UFDs and Localization

This post will be a little random. I plan on talking about a couple sufficient criteria for a ring $R$ to be a UFD, and then use (one of) them to show that the group ring $R[\Z^n]$ is a UFD when $R$ is 1. These criteria will involve the concept of localizing a ring, which is something I have wanted to talk about on this blog for a while now, so let’s start with that.


Localization 2 is just about the nicest algebraic operation 3 one can apply; although this is not apparent from its definition. In essense, localization gives us a way to invert a subset of elements of a ring $R$. In this way, it is a generalization of the field of fractions of a ring. Before constructing the localization of a ring, we need to know which subsets of elements we can invert. Throughout this post, all rings are commutative with unity.

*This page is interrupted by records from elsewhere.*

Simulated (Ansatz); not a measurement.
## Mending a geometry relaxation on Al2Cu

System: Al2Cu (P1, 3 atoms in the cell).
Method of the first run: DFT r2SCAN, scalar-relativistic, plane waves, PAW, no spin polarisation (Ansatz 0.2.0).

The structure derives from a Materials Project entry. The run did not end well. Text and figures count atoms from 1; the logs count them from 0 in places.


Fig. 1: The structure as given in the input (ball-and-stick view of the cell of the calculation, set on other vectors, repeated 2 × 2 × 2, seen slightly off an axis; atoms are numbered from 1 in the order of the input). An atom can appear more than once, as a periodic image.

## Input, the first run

Let $R$ be a ring. A subset $S\subset R$ is called multiplicative if $1\in S$ and $a,b\in S\implies ab\in S$.
Given a multiplicative set $S\subset R$, we can form the localization $\sinv R$ which is the ring $$\sinv R=\brackets{\left.\frac ab\right| a\in R,b\in S}$$ where addition and multiplication are defined as expected, and we say $$\frac ab=\frac cd\iff\exists u\in S:0=u(ad-bc)$$
Prove that addition and multiplication on $\sinv R$ are well-defined and actually do give it a ring structure.

Note that when $R$ is a domain (and $0\not\in S$), the condition on equality of fractions becomes the usual $a/b=c/d\iff ad=bc$. Note furthermore that $\sinv R\subset\Frac(R)$ and $\Frac(\sinv R)=\Frac(R)$. Finally, $\sinv R=0\iff0\in S$. In order to prevent me from saying something technically false, for the rest of the post, assume that $0\not\in S$ for any multiplicative set we consider.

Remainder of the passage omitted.